The New Zealand women’s eight has returned to Cambridge as the country’s first women’s eight crew to earn gold at the World Rowing Champs.
They’re now back training at Lake Karapiro, spending the coming season preparing for selection to the New Zealand Olympic Rowing team so that they can race the boat they qualified for Tokyo during the world championships in Austria.
“It was definitely tough because it was an Olympic qualification regatta, which means only five boats qualify, that was probably the most special thing for us,” said Lucy Spoors. “We definitely had a sense of confidence, after our earlier regattas in the year – getting at win at World Cup number three in Rotterdam, so we knew what we could achieve and had confidence under pressure.”
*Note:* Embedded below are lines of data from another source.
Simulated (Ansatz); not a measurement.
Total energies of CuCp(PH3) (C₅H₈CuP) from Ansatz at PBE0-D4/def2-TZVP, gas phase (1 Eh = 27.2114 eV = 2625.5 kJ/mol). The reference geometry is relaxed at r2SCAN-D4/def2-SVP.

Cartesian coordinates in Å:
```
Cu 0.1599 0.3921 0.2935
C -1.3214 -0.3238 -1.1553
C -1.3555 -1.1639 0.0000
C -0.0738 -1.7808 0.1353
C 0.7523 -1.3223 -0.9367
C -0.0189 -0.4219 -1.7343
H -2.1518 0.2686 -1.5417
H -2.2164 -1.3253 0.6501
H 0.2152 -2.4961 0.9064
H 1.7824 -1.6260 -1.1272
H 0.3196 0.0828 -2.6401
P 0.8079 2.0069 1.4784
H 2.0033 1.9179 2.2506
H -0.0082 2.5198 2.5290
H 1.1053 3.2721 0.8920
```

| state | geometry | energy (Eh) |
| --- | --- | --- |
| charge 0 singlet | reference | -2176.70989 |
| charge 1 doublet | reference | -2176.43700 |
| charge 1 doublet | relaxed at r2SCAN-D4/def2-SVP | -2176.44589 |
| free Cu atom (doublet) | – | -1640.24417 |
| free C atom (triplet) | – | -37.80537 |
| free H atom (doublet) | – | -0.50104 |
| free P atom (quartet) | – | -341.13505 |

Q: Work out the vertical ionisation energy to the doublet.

“We got to tick off that goal of being the first women’s eight from New Zealand to win, so that was quite special,” said Kelsey Bevan. “We’ve been slowly trying to tick things off, we qualified in 2015, got second, and then this year we won the world champs. That was really special because New Zealand has struggled with women’s eights. So, we’ve been slowly trying to develop an eight that can be top of the world, and it’s quite cool to finally have that.”
The NZ women’s pair Kerri Gowler and Grace Prendergast, also on the women’s eight, had two events to contest at the world champs – also winning the women’s pair final. “Having two events, they handled it really well,” said Spoors.
The women’s eight won both their heat and their final at the competition, winning by a narrow margin over Australia.
“We had a good start, but the Australians had started faster than us,” explained coxswain Caleb Shepherd. “They were just in front of us by about a canvas, and we sort of stayed in our boat, stayed on our rhythm through the middle, reached the thousand mark, and then brought it up to finish in the last 600 metres and managed to get past them.”
Despite winning by 2.8 seconds, Shepherd said the win was “tight the whole way” but “finished really well”.
“It’s pretty exciting,” said Shepherd. “It was really cool to think that people have tried before us, and come close a few times, but never quite done it, and for us to finally get there I think is really cool for the country.”
The elite rowers said school age rowers also training on Karapiro were welcome to come up and talk to them about advice or any lingering questions they may have.
“If you’re based in Cambridge just reach out, you can talk to us, we’re here to help,” said Kelsey.
“There’s still room to get faster, and that’s pretty much what we’re doing, training with our wider team and just trying to get faster for the Olympics.”